I was drifting through Twitter, as so often, when I came across this series of tweets by @quartzen. Text copied below for ease of reading.

 

I feel like modern writing advice is like…

  1. Just get a complete first draft down on paper, it’s okay if it’s awful, terrible, and the worst!
  2. ???
  3. Once you have a polished draft that’s as good as you can make it, look to beta readers, editing, and eventual publication!

***

It’s exactly like those “how to draw” things for kids where the first step is a couple of circles, maybe with a crosshair for facial features, the next step is “add some detail” (ie actually draw the thing perfectly), now you’ve got a great example of what you were trying to draw

Word.

Part of the reason Step 2 is usually missing is that it’s hard to give advice that applies to everyone. Some authors throw down a skeleton plot in their first draft that needs fleshing out; some people create well-developed worlds and characters first off, but have to go back and insert a skeleton to give their wobbling mass some story-bones. Some people go through multiple completed drafts; others find out what they’re doing while writing a much-revised first half of a first draft. (I’m that person. Generally speaking I loop over and over my first half to get everything in place, and then once I have that sorted it’s a straight trot to the end and I very rarely have to make significant changes to the second half.)

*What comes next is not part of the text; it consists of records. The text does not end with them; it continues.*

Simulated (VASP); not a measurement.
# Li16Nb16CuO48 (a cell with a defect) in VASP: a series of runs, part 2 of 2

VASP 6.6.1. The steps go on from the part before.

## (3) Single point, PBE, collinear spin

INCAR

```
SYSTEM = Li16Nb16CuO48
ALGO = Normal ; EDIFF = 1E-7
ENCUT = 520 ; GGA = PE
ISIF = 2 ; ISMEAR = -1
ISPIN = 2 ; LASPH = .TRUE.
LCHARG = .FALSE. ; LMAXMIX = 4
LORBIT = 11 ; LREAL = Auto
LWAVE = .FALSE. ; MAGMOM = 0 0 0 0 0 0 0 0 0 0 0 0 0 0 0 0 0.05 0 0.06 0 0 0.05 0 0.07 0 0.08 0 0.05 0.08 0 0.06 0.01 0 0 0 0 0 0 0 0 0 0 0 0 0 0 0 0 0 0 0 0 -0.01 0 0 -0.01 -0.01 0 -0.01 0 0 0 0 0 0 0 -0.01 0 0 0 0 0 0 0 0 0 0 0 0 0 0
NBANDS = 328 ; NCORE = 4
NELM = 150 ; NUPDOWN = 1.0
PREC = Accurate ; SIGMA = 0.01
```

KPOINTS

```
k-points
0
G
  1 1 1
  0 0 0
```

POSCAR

Also, each author changes with each book–you may find that Project X starts with a plot but Y is entirely character driven. Step 2 will be different not only for every author but for every author’s every MS.

All that said there’s a few broader points that we can apply: not to give specifics but to give a bit more shape to what Step 2 looks like.

2.i Work out what’s missing from your draft

Look at what you’ve got. Is it a well developed plot, populated with two-dimensional characters just doing what the story needs? Is it a lot of enjoyable interactions between well developed characters, but which wanders from place to place without a driving story? Have you gone big on the descriptions and low on the action, or vice versa? Are all the pieces there on the page, but it hasn’t come to life? Or is it a mass of inconsistent ideas glued together with willpower and fast typing?

Working out what’s missing from your story is not entirely easy because if you knew you’d have put it in already. It takes practice to identify these things. Unfortunately you really can’t assume a crit partner will do this bit for you–they’d have to be very good, omnipatient, and possessed of unlimited time. You really need to learn this yourself, which means being analytical, not too enamoured of your own work, and ready to kill your darlings.

So how to find your lacunae? Here are a bunch of general questions to consider:

Are my characters consistent?

It’s very common in a first draft for the heroine to start out motivated to avenge her brother’s death/terrified of public speaking/passionate about establishing her cupcake business, and then the author basically forgets about that, or switches that bit of motivation on and off depending on the requirements of the scene. It’s fine if your plot/character diverges from initial ideas, that’s what drafts are for, but you need to notice, go back, and tidy those up so your characters are consistent within their own messy humanity. If your characters’ behaviour is based on the exigencies of the plot from moment to moment, they won’t work as people.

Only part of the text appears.